Known as the poorest nation in the nation in the western hemisphere, Haiti’s troubles increased significantly with the passage of four deadly back-to-back storms in the fall of 2008. Fay, Gustav, Hanna and Ike killed more than 800 persons and devastated the small, impoverished island nation by washing away roads, bridges and crops. It was a $1.3 billion disaster. Over 80 percent of the country’s population was displaced by flood damage. A World Bank assessment determined that losses from the storms could total 15 percent of Haiti’s gross national product. Insisting Haiti is still struggling to recover from the hurricanes and cannot handle the return of citizens; President René Préval urged the Bush and Obama administrations to grant Haitians nationals in the US temporary protection status as victims of natural disasters. Numerous Haitian organizations have joined that call.
Will he, or won’t he? Haitian advocates wonder if the Obama era will bring fairer immigration practices. “One is hard-put to see why Homeland Security would want to continue a Bush administration policy of singling out only the Haitians for this immediate deportation” said TransAfrica founder Randall Robinson. The US Conference of Catholic Bishops and the NAACP argue TPS should be granted Haitians and Congressman Alcee Hastings has sponsored such a bill. Rapper Wyclef Jean says: “It’s important that Haitians get the justice that our Cuban brothers and sister get”. In his slight to Obama, Venezuelan President Hugo Chavez asks, “Is there a new government in the United States or is it Bush still in power?” Chavez accuses America of imperialism and says Obama continues the practice.
Haiti, once called The Jewel of the Antilles, was the richest colony in the entire world. In the 1750s Haiti provided as much as 50 percent of the Gross National Product of France. How could Haiti have once been the source of such wealth and today be the poorest country in the Western Hemisphere? How could land once so productive today be the hell-hole of the Caribbean? Since it declared independence in 1804, the US has played direct roles in its destruction.
The international community has turned its focus on the impoverished Caribbean island. A high-ranking delegation led by UN Secretary General Ban Ki-Moon, accompanied by former US President Bill Clinton, recently visited Haiti. Immediately after the visit, Secretary General Ban Ki-moon used his first audience at the Obama White House to address the plight of Haitians and promote “a golden opportunity to bring in investors and create hundreds of thousands of jobs in Haiti”. The World Bank announced a $5 million donation to repair schools.

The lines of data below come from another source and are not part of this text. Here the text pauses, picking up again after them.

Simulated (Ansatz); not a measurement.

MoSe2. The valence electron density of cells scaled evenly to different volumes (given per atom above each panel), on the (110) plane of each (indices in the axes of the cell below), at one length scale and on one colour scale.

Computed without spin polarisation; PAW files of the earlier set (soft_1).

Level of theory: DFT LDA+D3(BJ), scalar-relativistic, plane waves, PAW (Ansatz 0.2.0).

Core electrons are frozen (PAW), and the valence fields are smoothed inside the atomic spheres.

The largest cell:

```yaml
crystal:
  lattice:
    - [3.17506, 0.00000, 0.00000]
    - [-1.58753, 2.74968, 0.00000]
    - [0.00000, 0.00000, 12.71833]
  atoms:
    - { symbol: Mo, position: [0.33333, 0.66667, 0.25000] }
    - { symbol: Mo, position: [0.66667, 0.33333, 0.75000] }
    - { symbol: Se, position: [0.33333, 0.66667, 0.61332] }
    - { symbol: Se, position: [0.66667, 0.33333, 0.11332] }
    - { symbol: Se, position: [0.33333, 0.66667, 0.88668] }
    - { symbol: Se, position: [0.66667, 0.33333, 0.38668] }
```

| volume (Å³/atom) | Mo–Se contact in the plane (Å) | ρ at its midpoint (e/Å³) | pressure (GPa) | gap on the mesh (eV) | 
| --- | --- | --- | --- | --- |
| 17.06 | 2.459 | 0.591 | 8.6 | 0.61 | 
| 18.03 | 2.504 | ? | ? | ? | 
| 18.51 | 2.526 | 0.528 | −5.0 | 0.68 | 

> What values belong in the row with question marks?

Obama could be a change agent to what has been the same old American story: White Anglo-Saxons and most Europeans are welcome. But, for poor blacks, Latinos (except for Cubans) and most Asians, far different standards apply; none harsher than for Haitians despite dangers, poverty, devastation at home, and risks they take at sea. The Haitians awaiting deportation should get temporary protection status.